One response to the declining authority of government and science has been to seek to increase the legitimacy and democratic accountability of decision-making through new public consultation techniques - emphasising face-to-face deliberation between experts and stakeholders, and the inclusion of a range of social groups. However, many of these new techniques can be criticised for a lack of rigour and transparency, an undue emphasis on consensus and a failure to influence real decisions. More fundamentally, major problems arise for both established risk assessment techniques and new consultative approaches where decisions must be made about complex scientific and technological questions that raise difficult social, economic, cultural and ethical concerns.

Aims:

  • To examine how far scientific, expert-driven risk assessment techniques can be reconciled with deliberative approaches to public consultation

  • To develop a new approach to public consultation and technology assessment, called Deliberative Mapping

  • To test this new approach through a full-scale public consultation exercise - involving a range of experts and four North London based citizens' panels - in an assessment of the future options for the treatment of human organ failure

    Project Design

    The Deliberative Mapping project runs from June 2001 to March 2003. It draws upon previous work, at SPRU - Science and Technology Policy Research at the University of Sussex and the Environment and Society Research Unit (ESRU) University College, developing complementary processes for eliciting different factors underlying decisions about contentious environmental and technological risks.
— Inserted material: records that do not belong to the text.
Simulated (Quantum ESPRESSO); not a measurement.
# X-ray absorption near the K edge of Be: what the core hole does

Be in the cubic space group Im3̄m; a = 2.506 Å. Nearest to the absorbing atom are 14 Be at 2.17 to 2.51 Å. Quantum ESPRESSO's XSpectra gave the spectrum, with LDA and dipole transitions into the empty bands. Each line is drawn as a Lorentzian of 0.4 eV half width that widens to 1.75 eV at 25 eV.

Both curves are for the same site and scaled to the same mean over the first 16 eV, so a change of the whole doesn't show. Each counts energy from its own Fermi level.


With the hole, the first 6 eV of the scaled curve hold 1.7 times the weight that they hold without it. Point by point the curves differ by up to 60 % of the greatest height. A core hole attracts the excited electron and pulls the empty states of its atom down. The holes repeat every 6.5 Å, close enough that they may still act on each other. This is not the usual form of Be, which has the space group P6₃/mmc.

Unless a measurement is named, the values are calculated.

    The project will begin by setting up a panel of specialists, representing the range of interests concerned with the transplantation debate. These will be interviewed to provide quantitative and qualitative pictures of their own assessments of the range of transplantation options, and who will later serve as expert witnesses for the lay participants. A public opinion survey will be undertaken in North London to establish a snap shot of popular concerns and also to assist with the recruitment of four lay Citizens Panels. Each panel will then take part in a series of workshops, which will employ both quantitative and qualitative assessment techniques to build up a detailed picture of the participants' knowledge, value judgements and beliefs concerning the range of transplantation options, both before and after structured interaction with the specialist panel. Finally the specialists will also be re-interviewed to establish how their dialogue with the Citizens Panels might have affected their initial views.

    Importance of Research

    The Deliberative Mapping project seeks to integrate expert and citizen assessments within a new transparent framework for public consultation that emphases diversity and social learning as the basis for more robust, democratic and accountable decision-making.